What is bitcoin and how to buy it?
Users can buy bitcoins and also use computers to “mine” them by performing extensive algorithmic calculations.
To “mine” bitcoins, users must use their computers to search for 64-bit numbers, and then compete with other miners by repeatedly solving puzzles to provide the bitcoin network with the needed numbers.
Due to the decentralized programming of the Bitcoin system, only 25 Bitcoins can be obtained every 10 minutes, and by 2140 the maximum number of Bitcoins in circulation will reach 21 million. In other words, the Bitcoin system is capable of self-sufficiency, having been encoded to withstand inflation and prevent others from manipulating these codes.
Bitcoin – what it is and how a transaction using it takes place
Bitcoin is electronic cash similar to email, and both parties to the transaction need a “bitcoin wallet” similar to an email address and a “bitcoin address” similar to a bank account number. Similar to sending and receiving emails, the party sending the money pays the bitcoin recipient directly from their computer or smartphone to their address.
A bitcoin address is a string of letters and numbers about 33 digits long. The software can generate addresses automatically and does not require an Internet connection to exchange information when generating addresses. There is a wide range of bitcoin addresses available. Addresses and private keys come in pairs and are related like bank card numbers and passwords.
A bitcoin address is used like a bank card number to record how many bitcoins you have in it. You can generate as many addresses as you want. When each bitcoin address is generated, the corresponding private key is also generated for that address. This private key proves that you have ownership of the bitcoin at that address. We can simply think of a bitcoin address as a bank card number, and the private key for that address as the password for the corresponding bank card number. You can only use the money on the bank card number if you know the password to the bank. So keep your address and private key when using your bitcoin wallet.
Transaction flow
A transaction is pre-confirmed when bitcoin data is packaged into a “block.” It is further accepted when the block is merged with the previous one. After six, consecutive confirmations, the transaction is essentially irreversibly confirmed.
Bitcoin’s peer-to-peer network stores the history of all transactions in blockchain technology. This chain is constantly expanding, and once a new block is added, it cannot be deleted again.

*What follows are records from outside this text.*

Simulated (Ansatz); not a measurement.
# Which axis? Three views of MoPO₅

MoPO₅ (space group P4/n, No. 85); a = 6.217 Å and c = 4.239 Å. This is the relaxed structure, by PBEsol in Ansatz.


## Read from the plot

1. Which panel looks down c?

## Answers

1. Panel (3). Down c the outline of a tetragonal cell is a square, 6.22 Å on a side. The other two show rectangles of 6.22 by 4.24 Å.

Blockchain is actually a decentralized group of nodes on the user side and a distributed database of all participants and a record of the history of all transactions. Satoshi Nakamoto predicted that as the amount of data grows, the user side will want this data not to be stored entirely on its own nodes. To achieve this, he is using the introduction of a hash function mechanism. This will allow the user side to automatically sift out parts it will never use, such as some of the very early records of bitcoin transactions.
Bitcoin controversy
Some are concerned that bitcoin is being used for black market transactions such as drug trafficking, money laundering and other illegal activities. A website called Silk Road, which established a platform for unscrupulous people to trade bitcoin, has already been shut down by US authorities. U.S. police reported on October 25, 2013 that they had found $2.8 million worth of bitcoins in the computer of the site’s owner, Ross William Ulbrich.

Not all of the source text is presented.